Do your adult students struggle to decode unfamiliar words? Join the LINCS Reading and Writing and English Language Acquisition Communities for two live sessions on May 13 and 18 from 2 to 4 PM ET as Dr. Daphne Greenberg and her colleagues demonstrate a number of decoding and spelling instructional strategies. You will learn different tools for teaching letter-sound relationships, including tricky sounds and vowel combinations, two different approaches to decomposing multisyllabic words, and an organizational framework that can help our adult learners read unfamiliar words in an independent, flexible, and efficient manner.

Please register here for Session 1 on May 13 from 2 to 4 PM EDT.

Please register here for Session 2 on May 18 from 2 to 4 PM EDT. 

Comments

Steve- Thanks for posting the announcements about the two decoding instructional zoom sessions (Part 1 on May 13 from 2 to 4 PM EDT and Part 2 on May 18 from 2 to 4 PM EDT). 
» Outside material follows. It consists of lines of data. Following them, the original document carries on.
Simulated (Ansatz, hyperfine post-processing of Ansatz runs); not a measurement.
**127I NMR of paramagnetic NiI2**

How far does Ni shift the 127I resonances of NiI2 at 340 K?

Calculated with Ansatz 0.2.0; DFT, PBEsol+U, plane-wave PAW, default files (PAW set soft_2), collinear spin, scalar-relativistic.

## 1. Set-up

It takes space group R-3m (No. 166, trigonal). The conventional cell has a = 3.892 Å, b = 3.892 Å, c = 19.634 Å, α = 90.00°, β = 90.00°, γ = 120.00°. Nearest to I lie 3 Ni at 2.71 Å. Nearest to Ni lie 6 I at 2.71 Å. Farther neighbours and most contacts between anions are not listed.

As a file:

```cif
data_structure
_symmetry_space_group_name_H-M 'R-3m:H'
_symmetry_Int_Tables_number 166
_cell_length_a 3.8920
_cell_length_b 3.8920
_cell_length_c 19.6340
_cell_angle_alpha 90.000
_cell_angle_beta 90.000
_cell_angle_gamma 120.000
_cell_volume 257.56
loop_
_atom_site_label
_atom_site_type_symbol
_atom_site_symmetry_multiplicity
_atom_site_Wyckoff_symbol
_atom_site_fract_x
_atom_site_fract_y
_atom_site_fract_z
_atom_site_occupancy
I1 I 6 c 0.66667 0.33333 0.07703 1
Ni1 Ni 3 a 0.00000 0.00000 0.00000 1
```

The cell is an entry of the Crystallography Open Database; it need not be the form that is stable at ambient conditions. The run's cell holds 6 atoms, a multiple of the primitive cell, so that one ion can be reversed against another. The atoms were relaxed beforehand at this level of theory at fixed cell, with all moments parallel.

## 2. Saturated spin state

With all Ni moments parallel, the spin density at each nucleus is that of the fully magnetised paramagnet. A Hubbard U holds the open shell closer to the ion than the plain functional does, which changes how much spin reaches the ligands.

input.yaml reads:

I am excited that we will have an opportunity to share the decoding instructional strategies that we taught in our research study that was funded by the federal government as part of our larger Center grant activities (see csal.gsu.edu). We have shared these strategies at COABE and ProLiteracy conferences, and I encourage all of you who did not have a chance to attend our sessions, or would like a refresher, to join us. Many of our adult learners have gaps in their decoding knowledge, preventing them from becoming true independent readers (even those at higher levels of reading). Teaching them a few key strategies can help facilitate their goal of becoming more efficient, accurate, and fluent readers.